Building a Monitoring Solution for Containers (and Everything Else) - with Prometheus and Grafana

Monitoring Containers (and Everything Else) - with Prometheus and Grafana

Monitoring is the first level of observability - providing insight into your applications so you can quickly identify and fix issues. A good monitoring solution shows you at a glance how hard your apps are working and how well they're …

Author: Elton Stoneman


Monitoring is the first level of observability - providing insight into your applications so you can quickly identify and fix issues. A good monitoring solution shows you at a glance how hard your apps are working and how well they’re performing. The leading technologies in this space are Prometheus and Grafana, which work together to collect and visualize metrics from all parts of your application.

The modern monitoring stack

Monitoring used to be a simple problem - you needed to check the CPU, memory and disk of a fairly static set of servers. You’d install an agent on those machines which collected the data and pushed it to a centralized system. That system stored the metrics and provided the insight with dashboards and alerts. Then came containers and the cloud and those statically-driven systems didn’t make sense, because the world became dynamic. Now instead of running a handful of servers, you might be running dozens of VMs or hundreds of containers, scaling up and down automatically, and being replaced whenever updates are released.

In this world you need a monitoring system which is dynamic too, one which can discover new targets by itself and which has the flexibility to record and analyze any metrics which are important to you. That’s Prometheus, an open-source monitoring framework which is a CNCF project (the same foundation which stewards the Kubernetes project). Prometheus turns the collection process around - instead of servers running an agent to push data to a central server, your application components expose metrics in an HTTP endpoint and the central server pulls the data from the targets:


![Monitoring Containers (and Everything Else) - with Prometheus and Grafana][0]

This architecture makes metrics collection efficient and scalable, and it has the benefit of being centrally managed. You configure all aspects of metric collection in the Prometheus server, so if you want to change the frequency of collection, or add and remove targets, you can do that without any changes to your running systems. It also means you can run metric collection at different levels - you could have targets exposing the CPU and memory stats from servers, and more detailed stats showing you the disk read performance from SQL databases.

Prometheus pulls in all that metric data and stores it in a time-series database, so every item is stored with a timestamp recording when it was collected. That lets you query the current metrics and also find trends over time, which is what powers your application health dashboards. Query functionality is built into Prometheus, which runs an API server to process queries written in the Prometheus query language (PromQL). Prometheus is a complete monitoring framework, and it uses a generic metric format which is suitable for any component.
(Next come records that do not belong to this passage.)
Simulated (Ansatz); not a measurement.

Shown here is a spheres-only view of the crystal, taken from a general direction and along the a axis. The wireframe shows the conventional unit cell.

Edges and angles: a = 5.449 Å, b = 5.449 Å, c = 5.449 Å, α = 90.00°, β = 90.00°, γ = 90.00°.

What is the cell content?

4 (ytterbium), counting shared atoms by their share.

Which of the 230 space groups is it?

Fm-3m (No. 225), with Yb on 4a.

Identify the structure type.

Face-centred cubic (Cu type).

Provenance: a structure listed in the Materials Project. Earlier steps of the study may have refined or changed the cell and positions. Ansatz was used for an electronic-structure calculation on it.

Getting Started with Prometheus introduces you to Prometheus and application monitoring, it’s part of the Event Monitoring and Alerting with Prometheus learning path on Pluralsight.

Application, runtime and system metrics

Adding Prometheus support to your applications means providing an HTTP endpoint which publishes metrics in the Prometheus format. Browse to the /metrics endpoint of an application and the response will look like this:

# HELP node_filefd_allocated File descriptor statistics: allocated.
# TYPE node_filefd_allocated gauge
node_filefd_allocated 1184

# HELP node_disk_io_time_seconds_total Total seconds spent doing I/Os.
# TYPE node_disk_io_time_seconds_total counter
node_disk_io_time_seconds_total{device="sda"} 104.296

This example shows two metrics - typically there will be tens or hundreds of metrics, but the format is always the same. The HELP line shows some user-friendly information telling you what the data means, the TYPE line tells you what type of data it is, and then you get the actual metric value. Metrics are always numeric values, and the simplest data types are gauges - they represent a single value which can go up or down, and counters which always increase (or stay the same).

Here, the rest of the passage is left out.